September 2018 Chuch & State Magazine - September 2018

Mixed Decisions And Emotions: On Separation Of Church And State, There Was A Lot To Like – And A Lot To Loathe – About Justice Anthony M. Kennedy

  Rob Boston

On June 1992, we were all feeling a little uneasy at Americans United.

The Supreme Court had the previous November heard oral arguments in a case from Providence, R.I., concerning school-sponsored prayers during public school graduation ceremonies. We were awaiting a decision.

We didn’t have a good feeling about it. The high court was becoming more conservative. Early in 1988, a new justice had taken a seat on the court; his name was Anthony M. Kennedy.

Kennedy had been appointed by President Ronald W. Reagan, but he wasn’t Reagan’s first choice. Reagan originally named a judge named Robert Bork to the court. But the nomination of Bork, whose views were far to the right, sparked an intense backlash and a Senate fight that consumed several months. In the end, Bork failed to win confirmation, going down by a vote of 42 in favor and 58 against.

Reagan then nominated Douglas H. Ginsburg, a judge on the U.S. Court of Appeals for the District of Columbia Circuit. But Ginsburg’s nomination soon collapsed in the wake of reports that he had, in the 1960s and ’70s, smoked marijuana.

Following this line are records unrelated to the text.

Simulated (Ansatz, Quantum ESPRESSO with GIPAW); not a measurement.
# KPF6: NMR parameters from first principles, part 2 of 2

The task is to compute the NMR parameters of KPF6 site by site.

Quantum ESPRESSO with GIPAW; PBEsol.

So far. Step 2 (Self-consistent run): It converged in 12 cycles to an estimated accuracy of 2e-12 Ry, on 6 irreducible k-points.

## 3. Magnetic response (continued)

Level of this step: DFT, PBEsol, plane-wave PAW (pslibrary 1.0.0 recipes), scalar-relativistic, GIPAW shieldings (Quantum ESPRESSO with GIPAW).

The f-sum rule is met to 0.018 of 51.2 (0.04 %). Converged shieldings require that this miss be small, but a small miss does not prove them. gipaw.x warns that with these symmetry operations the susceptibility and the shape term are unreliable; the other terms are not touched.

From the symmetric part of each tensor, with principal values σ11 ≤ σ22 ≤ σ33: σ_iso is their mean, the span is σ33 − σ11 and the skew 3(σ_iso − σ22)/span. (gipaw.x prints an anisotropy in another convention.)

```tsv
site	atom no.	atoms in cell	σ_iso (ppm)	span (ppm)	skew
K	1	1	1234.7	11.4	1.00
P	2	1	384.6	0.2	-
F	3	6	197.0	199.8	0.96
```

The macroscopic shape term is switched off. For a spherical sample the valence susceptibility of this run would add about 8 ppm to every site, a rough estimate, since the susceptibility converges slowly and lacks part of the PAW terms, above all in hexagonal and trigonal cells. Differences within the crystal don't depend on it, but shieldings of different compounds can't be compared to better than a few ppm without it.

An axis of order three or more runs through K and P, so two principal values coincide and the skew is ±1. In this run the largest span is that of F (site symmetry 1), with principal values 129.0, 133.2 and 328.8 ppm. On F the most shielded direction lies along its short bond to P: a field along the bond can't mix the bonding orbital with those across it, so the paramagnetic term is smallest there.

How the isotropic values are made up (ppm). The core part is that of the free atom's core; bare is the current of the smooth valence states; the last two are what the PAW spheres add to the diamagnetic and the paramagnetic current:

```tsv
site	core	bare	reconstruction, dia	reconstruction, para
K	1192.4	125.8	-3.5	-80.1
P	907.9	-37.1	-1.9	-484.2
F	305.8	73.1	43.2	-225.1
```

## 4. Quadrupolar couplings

Kennedy, a federal appeals court judge in California, was Reagan’s next nominee, and the third time proved to be the charm. Kennedy sailed onto the court with little controversy, in part because his record was fairly scant – and not just on church-state issues. I started working at Americans United just weeks after Kennedy was nominated, and I was charged with the task of looking into his record. There wasn’t much to find.

President Ronald Reagan and Justice Anthony Kennedy

(Photo: President Ronald Reagan with his Supreme Court nominee Anthony Kennedy in 1987. Credit: Ronald Reagan Presidential Library and Museum.)

But Kennedy soon gave us cause to worry. In a 1989 case dealing with the display of religious symbols on government property in Allegheny County, Pa., Kennedy groused that the court was on the wrong road when it came to church-state relations. He opined that “substantial revision” of the court’s jurisprudence in this area might be necessary.

Flash forward a few years to 1992, and you can tell why we were nervous. The school prayer rulings were at that time 30 years old. They had never been eroded. Speculation was that the court would, at the very least, allow official prayers at events such as graduation. Or it might go further and overturn the cases from 1962 and ’63, once again allowing pub­lic schools to sponsor daily pray­ers and Bible reading.

In those pre-internet days, the only way to quickly get a copy of a Supreme Court ruling was to physically go to the court and pick one up. If you were unable to go to the court and wanted to hear breaking news, you’d better stay near a radio or keep your television tuned to a 24-hour news channel.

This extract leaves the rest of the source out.